Most young people were expected to choose their career paths early
and take a prescribed set of courses leading to their specialty;
there was no tradition of liberal education in the arts and sciences
or the possibility of elective courses.
Higher
education in the former Soviet Union has differed from that in America
or Europe mainly by its emphasis on research as the central mission
of the academy institutes, such as the Russian Academy of Sciences,
and on teaching as the province of the universities. Some mix of
the two is beginning to emerge in universities such as Moscow State
and St. Petersburg State, but, overall, universities in the FSU
have never been strong in basic research. In 1997, only 8.5 percent
of all researchers in all fields in Russia with doctoral degrees
were in universities, according to a recent article in Science magazine.

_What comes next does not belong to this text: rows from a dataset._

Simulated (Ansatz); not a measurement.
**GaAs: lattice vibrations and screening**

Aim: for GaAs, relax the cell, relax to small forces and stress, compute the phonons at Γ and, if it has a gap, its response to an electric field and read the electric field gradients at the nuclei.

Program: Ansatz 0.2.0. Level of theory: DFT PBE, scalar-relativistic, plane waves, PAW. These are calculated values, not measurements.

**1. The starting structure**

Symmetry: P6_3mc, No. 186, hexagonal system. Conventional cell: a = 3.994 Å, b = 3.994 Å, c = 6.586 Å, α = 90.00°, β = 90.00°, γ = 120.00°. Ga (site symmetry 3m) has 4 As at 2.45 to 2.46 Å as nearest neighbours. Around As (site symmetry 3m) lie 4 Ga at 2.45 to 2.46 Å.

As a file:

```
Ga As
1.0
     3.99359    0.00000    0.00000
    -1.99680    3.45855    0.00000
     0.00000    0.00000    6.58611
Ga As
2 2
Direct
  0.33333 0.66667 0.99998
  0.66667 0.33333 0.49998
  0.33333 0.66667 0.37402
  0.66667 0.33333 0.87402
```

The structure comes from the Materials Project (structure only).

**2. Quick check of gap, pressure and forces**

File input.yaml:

With all the financial pressures upon institutions, the teaching
load for most university professors is heavier, leaving them very
little time for research.
While
institutions of higher learning in the FSU have been largely freed
from control by their respective governments, the drastic decline
of federal support for universities, university researchers, and
graduate students, not to mention researchers in academy institutes,
has devastated the infrastructure for science and engineering and
indeed for nearly all specialties in the post-Soviet period. Tuition
fees have been introduced in many institutions, and the ability
to pay is beginning to have more influence than talent in determining
a students academic future. In the early 1980s, as Science
has reported, the Soviet Union had the largest community of scientists
and engineers on earth, larger than that in the United States. Today,
dramatically reduced research budgets have spelled the departure
or dismissal of more than half of all Russian scientists and engineers
active in 1990. Less than one-third of Russians with a science or
engineering education are now at work in their specialties.
Local
reformers and academic entrepreneurs have succeeded in pulling some
of their institutions into the new era, although few anticipated
the deepening financial and administrative crises at all levels
of education. A wide range of programs, some designed and financed
by Western organizations, to rebuild higher education, to create
private nongovernmental colleges and universities in Russia and
elsewhere, or to support individual scholars has certainly yielded
important benefits. Between 1993 and 1997, according to Science,
the number of higher education institutions in Russia increased
by 40 percent to 880, 302 of them nongovernmental. Hundreds of professors
whose salaries would have been cut drastically or their opportunities
for advancement blocked have received generous teaching appointments
as well as grants and awards.
But
individualizing opportunities does not address the structural problems
of institutions, and institutional strategies often require open-ended
support from outside donors. The new nongovernmental institutions
tend to benefit only those fortunate enough to be associated with
them. Most emphasize teaching in the areas now popular with students
in Russia and elsewhere in the FSU, such as management, law, and
economics, international relations, psychology, religion, and journalism.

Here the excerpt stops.